Panorama
 
 
 
 
 

STATEMENT BY ACHIM STEINER TO THE UNIVERSAL POSTAL UNION’S 24TH UNIVERSAL POST CONGRESS


Environmental Panorama
International
July of 2008


Theme: The Postal Sector, an essential component of the global economy.
Your Intervention:The Environment and the Postal Sector
Geneva, 25 July 2008-Every generation has its challenges. The challenge for this one is the environment. Almost every dial on the sustainability indicator chart is pointing in the wrong direction.

Limits are being reached and breeched, whether it be fish stocks; land degradation; deforestation in Africa; the price of oil or the price of wheat or the levels of greenhouse gases in the atmosphere.

Why should all this matter to the world's postal services?

It matters because postal services are one the one hand a global business and on the other hand a social, local good.

You are big bulk buyers of commodities like oil and paper and local purchasers of computer systems to paper clips.

You are also in the community providing goods and services-from processing road tax applications to offering internet access-for villages, towns and cities.

Your workers often have a direct and in many ways unique relationship with the public at the level of the household and the high street post office counter.

You also interface with the rich and the poor and the ethnic minorities.

Post men and women and the world's postal services are thus in many ways quite special, operating at the level of the global but also right at the grassroots.

Thus you are not only operations able to influence markets and economies big and small.

You have the position of role model within communities. And with that perhaps comes responsibilities.

Ladies and gentlemen,

Businesses and services in the 21st century will be defined on how rapidly they implement measures and strategies to buffet them from the quite dramatic winds of change sweeping our world.

But also how fast they recognize and adapt to the equally abundant opportunities unfolding-opportunities to transform the way we manage the nature and natural resources that underpin most if not all economic activity.

Opportunities to shape urban living from transport networks; renewable energies and energy efficient buildings and waste management to air quality and social inclusion.

Opportunities to empower society to join in this transition to a Green Economy-perhaps a more easily digestible term for the more familiar concept of sustainable development.

Individual postal services are starting to rise to the challenge. In terms of transport, La Poste in France aims to have 10,000 of its 60,000 vehicle fleet electric by 2012.

Australia Post is testing hybrid trucks and TNT in the Netherlands is working with UNEP on a Driving Clean initiative.

In China, and in support of the Beijing Olympics, postal service vehicles there will meet Euro IV emissions standards before the starting pistol fires.

This is a good start. But the potential is far larger given the environmental footprint and the opportunity to tread far more lightly.

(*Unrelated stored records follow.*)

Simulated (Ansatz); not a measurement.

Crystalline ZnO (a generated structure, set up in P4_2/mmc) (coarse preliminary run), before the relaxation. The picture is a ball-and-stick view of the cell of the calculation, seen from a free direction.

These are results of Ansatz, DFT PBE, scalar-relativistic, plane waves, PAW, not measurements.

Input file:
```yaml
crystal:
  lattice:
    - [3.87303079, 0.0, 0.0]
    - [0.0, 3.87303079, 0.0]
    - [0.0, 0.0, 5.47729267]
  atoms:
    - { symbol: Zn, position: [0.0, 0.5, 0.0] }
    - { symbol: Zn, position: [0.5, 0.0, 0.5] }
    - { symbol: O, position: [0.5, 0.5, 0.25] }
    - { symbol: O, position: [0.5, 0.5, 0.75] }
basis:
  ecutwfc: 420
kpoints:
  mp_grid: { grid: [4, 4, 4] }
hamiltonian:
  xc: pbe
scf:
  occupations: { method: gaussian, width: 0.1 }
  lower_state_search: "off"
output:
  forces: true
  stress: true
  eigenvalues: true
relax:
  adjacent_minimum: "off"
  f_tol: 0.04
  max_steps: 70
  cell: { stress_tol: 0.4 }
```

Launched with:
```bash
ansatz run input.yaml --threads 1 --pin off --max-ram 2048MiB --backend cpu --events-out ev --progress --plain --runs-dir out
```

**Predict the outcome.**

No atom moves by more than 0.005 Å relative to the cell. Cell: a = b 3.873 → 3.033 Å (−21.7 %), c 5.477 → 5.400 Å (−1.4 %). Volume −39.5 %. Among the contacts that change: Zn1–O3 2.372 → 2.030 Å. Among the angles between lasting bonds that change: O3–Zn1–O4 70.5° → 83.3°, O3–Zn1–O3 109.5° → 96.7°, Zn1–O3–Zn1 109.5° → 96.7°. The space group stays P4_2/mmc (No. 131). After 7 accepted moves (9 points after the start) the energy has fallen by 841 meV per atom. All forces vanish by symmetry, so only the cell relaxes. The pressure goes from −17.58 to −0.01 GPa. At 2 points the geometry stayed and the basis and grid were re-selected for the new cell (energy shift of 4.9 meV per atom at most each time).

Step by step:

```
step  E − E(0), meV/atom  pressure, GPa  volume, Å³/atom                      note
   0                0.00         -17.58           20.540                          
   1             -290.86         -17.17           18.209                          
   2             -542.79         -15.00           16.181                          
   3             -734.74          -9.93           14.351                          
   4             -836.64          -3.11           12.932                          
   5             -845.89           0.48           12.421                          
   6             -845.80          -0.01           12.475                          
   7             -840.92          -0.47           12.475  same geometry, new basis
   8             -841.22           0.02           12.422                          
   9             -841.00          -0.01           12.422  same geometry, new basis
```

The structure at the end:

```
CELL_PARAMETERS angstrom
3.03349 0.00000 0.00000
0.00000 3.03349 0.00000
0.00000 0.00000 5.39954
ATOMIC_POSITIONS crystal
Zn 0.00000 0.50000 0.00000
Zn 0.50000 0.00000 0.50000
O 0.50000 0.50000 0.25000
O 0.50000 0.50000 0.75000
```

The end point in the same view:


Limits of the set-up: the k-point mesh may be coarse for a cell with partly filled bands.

With some 660,000 postal establishments; 250,000 motorcycles; over 600,000 cars, vans and trucks and hundreds of aircraft; the opportunity to influence energy-significant industries and green the procurement; manufacturing and marketing chains-from automobile and aero-engine manufacturers to those that produce appliances; inks; adhesives and paper-is huge.

With five million-perhaps as many as 10 million-employees, postal service employ more than the oil and gas industry (2.3 million).

So in this 60th anniversary year of UPU, I am delighted that Edouard Dayan and I have signed an agreement to first assess the climate footprint of the world's postal services.

And then offer the UPU's 191 member states a range of solutions to shrink that footprint.

It is part of a wider initiative by the UN, under the guidance of Secretary-General Ban Ki-Moon, to transform the institution into a climate neutral one.

Ladies and gentlemen,

I have another proposal which I would be keen to discuss with you that also plays to the postal services' strengths and the need to catalyze public awareness on climate change.

In late 2009, in Copenhagen, Denmark member states will gather under the UN Framework Convention on Climate Change to agree on a new, global regime.

One that truly echoes to the challenge of stabilizing emissions to avert nothing less than disaster.

One that unleashes market forces and human ingenuity. And one that ensures financial flows to vulnerable societies to adapt to the climate change already underway.

We had the power of science-we had the Intergovernmental Panel on Climate Change-presenting us with the indisputable facts in 2007.

This made the climate convention agreement in Bali last year possible. But we do not have the same lever available over the next 17 months.

Governments, instead of putting a first class stamp or an overnight delivery sticker on their ambitions for Copenhagen, are at best able to go for second class at this point in the negotiations.

And some have not got as far as even writing their climate commitment letters, let alone purchasing the envelopes or the stamps.

In short, Copenhagen could prove to be less a red letter day and more a notice of foreclosure on the sustainable development needs of nearly seven billion people.

Galvanizing local authorities, businesses and the public, in order to focus and empower the minds of politicians, thus must be part of the response and now.

Can the postal services help? The UN will soon be producing a system-wide campaign including a logo and slogans to focus public awareness on the extraordinary and historic challenge we face less than 500 days from today in Copenhagen.

Your reach is enormous-more than 430 billion letters, parcels and the like delivered domestically and annually alongside some 5.5 billion international items and over six billion ordinary parcels.

If only a fraction of these carried the new UN climate logo during 2009, what an impact this could have in terms of reaching the public on the issue of our age.

National postal services often carry environmental themes via special edition stamps and first day covers.

How about a series on climate change from your unique national perspective-the threats, but also the opportunities from the melting away of glacier and sea level rise to the potential for renewable energy such as wind, wave and geothermal.

This is not a pipedream. UNEP has just partnered with La Poste in France on just such a product-a book of stamps featuring sustainable development issues that also double up as a pocket information guide.

I better leave it there except to say that a global partnership with postal services on the climate change challenge would not be difficult to initiate.

UNEP already works with the International Olympic Committee and Olympic movement on greening the games.

Also with a growing number of countries; cities and companies-now even international music festivals-on our Climate Neutral Network (www.climateneutral.unep.org) to mention but two examples that have broken new ground.

I hope you can tell from my remarks that I prize this new partnership with the UPU and the postal services of the world for its potential for transformation-transformation to accelerate the 'delivery' to the doorsteps of homes and businesses everywhere of tomorrow's economy, today.